TDSet, TChain etc

Hi experts,
I would like to produce a chain with several thousand files, and pass it to a selector. But when you add files to a chain you do so by name, which hides bad files. You must either open the file manually to make sure it is not a zombie, or add non-existent or corrupted files to the chain.

Perhaps a better way to do this is to pass a TDSet, and adding only those files to it that are “staged” and “non-corrupted”. In the documentation this is the method below:
Bool_t TDSet::Add (TCollection *fileinfo, const char *meta=0, Bool_t availableOnly=kFALSE, TCollection *badlist=0)

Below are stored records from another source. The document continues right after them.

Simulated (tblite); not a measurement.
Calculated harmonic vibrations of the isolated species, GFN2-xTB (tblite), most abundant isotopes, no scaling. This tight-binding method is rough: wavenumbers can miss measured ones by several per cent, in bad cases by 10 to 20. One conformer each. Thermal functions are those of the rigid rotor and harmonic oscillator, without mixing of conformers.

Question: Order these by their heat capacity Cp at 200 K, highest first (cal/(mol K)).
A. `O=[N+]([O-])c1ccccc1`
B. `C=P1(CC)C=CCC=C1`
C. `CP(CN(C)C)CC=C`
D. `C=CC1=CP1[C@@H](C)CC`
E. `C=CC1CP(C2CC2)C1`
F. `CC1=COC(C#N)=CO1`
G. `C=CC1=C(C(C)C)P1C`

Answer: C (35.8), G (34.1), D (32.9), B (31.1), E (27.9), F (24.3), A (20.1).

Question 1) What does it mean and how do I “stage” the TDSet?

Question 2) Is there a way (like dataDir.GetListOfFiles()) to get a collection of TFiles instead of TSystemFiles? Or interpreting the TSystemFiles as TFiles? (see my error below)

Question 3) Generally, how do I make use of the “availableOnly” flag to get only good files in my TDSet?

A code snippet from my program is:

  TChain *inTree=new TChain("mytree");
  inTree->Add(fileName);
  
  TString dataPath;
  dataPath="/scratch/mgv4ce/rootfiles/";
  TSystemDirectory dataDir(dataPath, dataPath);
  TList *flist = dataDir.GetListOfFiles();
  TDSet *data= new TDSet();
  data->Add(flist,0,kTRUE,0);
  
  mySelector *s=new mySelector();
  Long64_t nentries=1000000000;
  Option_t *option="";
  proof->Process(data,s,option,nentries,0); //this says the data is empty
  //inTree->Process(s,option,nentries,0);  //this works just fine

The error I get is

Warning in <TDSet::Add>: found object fo unexpected type TSystemFile - ignoring
Warning in <TDSet::Add>: found object fo unexpected type TSystemFile - ignoring
Warning in <TDSet::Add>: found object fo unexpected type TSystemFile - ignoring
...etc
Error in <TDataSetManagerFile::ParseUri>: DataSet name is empty
Error in <TProofLite::Process>: from AssertDataSet: no dataset(s) found on the master corresponding to: 

Many thanks for the help!

Dear mgv4ce

For large datasets in PROOF please see : root.cern.ch/working-data-sets .
Alternatively you can use TChain::Add with a directory path as argument to load all the files in the directory, but without checks on their existence or quality.

G Ganis

Dear Ganis,
Thanks for the reply.

I looked at the tutorial already. It does not answer my basic question:
Q: How do I use the method below?
Bool_t TDSet::Add (TCollection *fileinfo, const char *meta=0, Bool_t availableOnly=kFALSE, TCollection *badlist=0)

I presently am doing:

   TString protocol = "file://";
   TString inDIR="/directory/path/";
   TSystemDirectory inDir(inDIR, inDIR);
   TFileCollection* fc = new TFileCollection("files", "files");
   fc->Add(protocol + inDIR + "*.root");
   fc->SetDefaultTreeName("usertree");
   TDSet *data= new TDSet();
   data->Add(fc,"",kTRUE);

This results in a compiling error:

main.cpp: In function ‘int main(int, char**)’:
main.cpp:89: error: no matching function for call to ‘TDSet::Add(TFileCollection*&, const char [1], const Bool_t&)’
/nv/blue/bkw1a/apps/root-5.34.28/include/TDSet.h:193: note: candidates are: virtual Bool_t TDSet::Add(const char*, const char*, const char*, Long64_t, Long64_t, const char*)
/nv/blue/bkw1a/apps/root-5.34.28/include/TDSet.h:196: note:                 virtual Bool_t TDSet::Add(TDSet*)
/nv/blue/bkw1a/apps/root-5.34.28/include/TDSet.h:197: note:                 virtual Bool_t TDSet::Add(TCollection*, const char*, Bool_t, TCollection*)
/nv/blue/bkw1a/apps/root-5.34.28/include/TDSet.h:199: note:                 virtual Bool_t TDSet::Add(TFileInfo*, const char*)

I try to simply passing the TFileCollection cast as a TCollection, but this causes segfaults.

How can I get the underlying TFileInfo from the TFileCollection so that I can pass the list?

Thanks again!
Mike

Dear Mike,

TFileCollection has a getter for the list of files:

data->Add(fc->GetList(),"",kTRUE);

G Ganis